Many naysayers have said lately that “dystopian fiction” is dead. Or even more incredulously, that it is past its prime. Let me tell you, neither of those is true.
How do I know this? A quick search of the Amazon Kindle store bestsellers top twenty list – these are the highest selling books in the entire store – shows one dystopian fiction novel and a fantasy novel with strong dystopian elements. Then there’s the popularity of other series where dystopian elements dominate – like Red Rising or Fourth Wing.
Dystopian isn’t dead. It’s just been repackaged.
Today’s dystopian reads are nothing like your dystopian books from high school. As much as I enjoyed 1984, Animal Farm, The Giver, or The Parable Of The Sower, today’s dystopian books have taken the best of other genres and woven that into the classic dystopian themes and settings from the classics.
Take the uber-popular Hunger Games series, for example. This series weaves in a coming of age story (a popular Young Adult Fiction plot device) with the action and adventure, bombs, and battles a reader of military sci-fi might expect, and the hopeful character brokenness and growth points from a women’s fiction novel.
Again, dystopian isn’t dead. It’s just been repackaged for a new generation of readers.

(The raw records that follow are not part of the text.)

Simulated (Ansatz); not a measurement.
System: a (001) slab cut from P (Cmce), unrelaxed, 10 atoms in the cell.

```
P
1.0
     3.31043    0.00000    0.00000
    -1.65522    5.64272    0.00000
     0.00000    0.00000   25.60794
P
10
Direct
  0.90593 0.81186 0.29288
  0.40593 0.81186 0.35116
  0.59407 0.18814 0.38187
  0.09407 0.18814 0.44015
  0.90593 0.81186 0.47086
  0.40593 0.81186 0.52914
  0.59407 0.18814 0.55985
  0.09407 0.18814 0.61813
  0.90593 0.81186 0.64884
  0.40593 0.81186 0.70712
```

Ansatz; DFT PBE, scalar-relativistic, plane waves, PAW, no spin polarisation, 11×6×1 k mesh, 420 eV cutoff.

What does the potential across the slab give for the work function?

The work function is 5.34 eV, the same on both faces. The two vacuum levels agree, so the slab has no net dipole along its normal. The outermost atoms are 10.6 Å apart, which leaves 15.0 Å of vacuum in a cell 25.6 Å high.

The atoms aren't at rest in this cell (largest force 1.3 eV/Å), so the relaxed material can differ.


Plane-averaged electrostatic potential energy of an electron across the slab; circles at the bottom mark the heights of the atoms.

So, what’s coming for dystopian fiction?
While writing the Divided series, a young adult dystopian tale which puts America into a racially-divided future, I asked myself this same question.
I see modern day dystopian authors tackling issues at the edge of societal debate.
Issues like the use and ethics of AI — Murderbot series by Martha Wells, Klara and The Sun by Kazuo Ishiguro, or Emma Ellis’s Degrees of Freedom series.
Or the dangers of climate change on coastal cities — The Ministry For The Future by Kim Stanley Robinson, Claire Littlemore’s Flow Series, or The Thaw Chronicles by Tamar Sloan and Heidi Catherine.
And the effect of racism and division on our society — War Girls by Tochi Onyebuchi, KA Riley’s The Resistance Trilogy, and my own Divided series.
Second, I see authors exploring the boundaries of ethics and science, using dystopian elements to weave in a prophetic warning to modern-day readers.
Works like Pierce Brown’s Red Rising come to mind in this category. Not specifically classed as young adult dystopian, Red Rising and the rest of the series portray a society rife with division and corruption, mirroring the first century Roman Empire, but woven into a Martian setting and a science fiction story.
Lastly, I see authors setting another type of story – a mystery, a paranormal romance story, or a thriller – inside a dystopian future. An example of this would be the mystery wrapped within a mysterious dystopia whose details are never shared — Never Let Me Go by Kazuo Ishiguro. Or consider The Maze Runner, which is a closed-room mystery set in a dystopian future, at least until the cast finds a way out of the maze.
Dystopian fiction has evolved and changed, ending up in a place distant enough from the classics of high school reading lists to give us a break from the unrelenting negativity and terror of dystopian futures, while still maintaining the defining characteristics of the genre. And for that reason, dystopian fiction will always be in demand, even when life resembles a dystopia.
After all, don’t we want to see if we’ll survive what the future has in store for us?